Starting next year, Illinois public schools will be required by law to include LGBTQ history in their curriculums.
On Friday, Gov. J.B. Pritzker (D) signed House Bill 246, which mandates that the subject be taught as of July 1, 2020.
The measure stipulates that students must study “the roles and contributions of lesbian, gay, bisexual, and transgender people in the history of this country and this State.” The bill also includes similar mandates for African American history and that of various other groups, including Polish, Irish, Italian, Hispanic and Asian Americans.
In keeping with the bill’s objective of promoting a diverse and inclusive history curriculum, it requires that “events related to the forceful removal and illegal deportation of Mexican-American U.S. citizens during the Great Depression” be taught as well.
After the bill passed the state Legislature in May, one of its co-sponsors, Democratic Sen. Heather Steans of Chicago, hailed it as “one of the best ways to overcome intolerance.”
“It is my hope that teaching students about the valuable contributions LGBTQ individuals have made throughout history will create a safer environment with fewer incidents of harassment,” she said. “LGBTQ children and teenagers will also be able to gain new role models who share life experiences with them.”
In a statement released Friday, Victor Salvo, Executive Director of the Legacy Project, a nonprofit LGBTQ advocacy group, called the measure a “life-saving law” that has placed the state “on the right side of history.”

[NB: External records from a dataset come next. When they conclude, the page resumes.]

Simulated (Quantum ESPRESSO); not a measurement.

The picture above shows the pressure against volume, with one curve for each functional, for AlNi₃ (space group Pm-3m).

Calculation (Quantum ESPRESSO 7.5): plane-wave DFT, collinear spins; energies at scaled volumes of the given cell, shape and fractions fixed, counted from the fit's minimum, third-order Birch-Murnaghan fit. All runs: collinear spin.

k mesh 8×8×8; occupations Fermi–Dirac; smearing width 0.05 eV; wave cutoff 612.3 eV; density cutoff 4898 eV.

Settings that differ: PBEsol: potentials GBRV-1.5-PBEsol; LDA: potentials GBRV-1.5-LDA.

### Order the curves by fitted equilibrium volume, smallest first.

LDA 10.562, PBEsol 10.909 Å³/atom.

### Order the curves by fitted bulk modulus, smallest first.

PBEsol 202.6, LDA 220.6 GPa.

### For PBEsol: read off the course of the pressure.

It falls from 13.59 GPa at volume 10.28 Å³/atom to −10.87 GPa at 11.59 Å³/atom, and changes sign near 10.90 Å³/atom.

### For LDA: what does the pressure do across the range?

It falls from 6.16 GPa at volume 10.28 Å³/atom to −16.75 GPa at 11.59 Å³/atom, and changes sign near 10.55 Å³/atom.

“To deny a child information that could give them hope, that could help them feel less alone, that could help them feel like they mattered ― while at the same time condemning them to hearing bigoted slurs in the hallways of their schools ― is a cruelty that every feeling adult has a responsibility to stop.”
CORRECTION: A previous version of this article mistakenly attributed quotes from Victor Salvo of the Legacy Project to Equality Illinois, another LGBTQ advocacy group.